Allrounder Dwayne Bravo is excited to be back playing T20 for the West Indies and believes the team could do with his death bowling. Bravo was named in West Indies’ 13-member squad that plays three T20Is against Ireland starting Wednesday, with current chairman of selectors Roger Harper saying the allrounder was brought back with the “specific” intention of being a death-overs specialist when West Indies defend their T20 World Cup title in Australia later this year.

“Death bowling is an art,” Bravo told a Trinidad-based radio station I955 fm. “Not many people around the world have really nailed death bowling to the T. If you ask anyone in world cricket to name five death bowlers in the last decade, definitely my name will come along with Lasith Malinga, Jasprit Bumrah, Mitchell Starc.

“It is not an easy time of the game, that’s why it is called death. A special skill is required to bowl in those situations. Most times, if you have the ball in the death overs, and you don’t win the game, everyone turn to you, and say, “okay, it is because of the last over”. But you don’t win or lose a game in the last over. So many times, I win a game in the last over and no one says anything. I have defended 6 runs in 6 balls. I have defended 11 runs in 6 balls. I don’t have to prove anything to anyone. My stats over the years are there for everyone to see. Like I said, if you were to name three or five death-over specialists my name will be there.”
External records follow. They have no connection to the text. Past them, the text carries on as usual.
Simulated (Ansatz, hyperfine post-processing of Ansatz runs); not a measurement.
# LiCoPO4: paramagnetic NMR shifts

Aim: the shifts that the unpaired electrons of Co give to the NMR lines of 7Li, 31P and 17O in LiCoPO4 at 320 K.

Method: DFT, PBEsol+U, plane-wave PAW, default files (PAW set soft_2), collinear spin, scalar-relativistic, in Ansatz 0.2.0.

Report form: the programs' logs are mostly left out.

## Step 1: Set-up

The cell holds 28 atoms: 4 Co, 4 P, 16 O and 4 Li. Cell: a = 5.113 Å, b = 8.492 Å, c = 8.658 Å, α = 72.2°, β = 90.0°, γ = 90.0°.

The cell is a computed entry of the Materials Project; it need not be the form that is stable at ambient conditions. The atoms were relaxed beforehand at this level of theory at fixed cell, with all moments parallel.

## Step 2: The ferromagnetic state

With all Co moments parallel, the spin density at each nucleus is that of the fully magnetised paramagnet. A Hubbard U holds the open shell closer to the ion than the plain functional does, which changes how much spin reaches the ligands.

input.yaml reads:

In November, when Bravo said he is open to come out of retirement and play T20 for West Indies, he had the Ireland series in mind and could not hide his excitement when he received a call from Harper about his inclusion in the squad.

“It’s a great feeling,” Bravo said. “I feel like a kid again when I first get a call Mr Harper that welcome back to the team and play international cricket and they were looking forward to have me back. It is something that was always on my mind since the change of leadership and stuff. So just happy I get the opportunity to represent the region again and I am looking forward to doing my best.”

Bravo last played for the West Indies in 2016 but has continues to remain an impact player for T20 franchises across the world. Last year however, Bravo picked up a finger injury that kept him out of the Caribbean Premier League but he came back strong in the Abu Dhabi T10 in November where he picked up eight wickets and guided Maratha Arabians to the title.

“I had this broken finger, (which) kept getting stronger. I started practising, played a couple of games for Queen’s Park (his local club in Trinidad), but over the years, despite not playing not much cricket, I am still able to go there and compete and contribute in a very good way,” Bravo said.

“For example in the last T10 league, I hadn’t played any cricket in about four months prior to that and still was able to go there and deliver and also win the title. It is just happy time for me. Since I announce my return in December, my mind and my motivation was on this series and now that I’m selected, I am very happy.

“I’m a better bowler, I’m a better all-round cricketer. Obviously, I’m older, so I will not be as quick I used to be before, but I am also very smarter and have a bigger knowledge on the game.”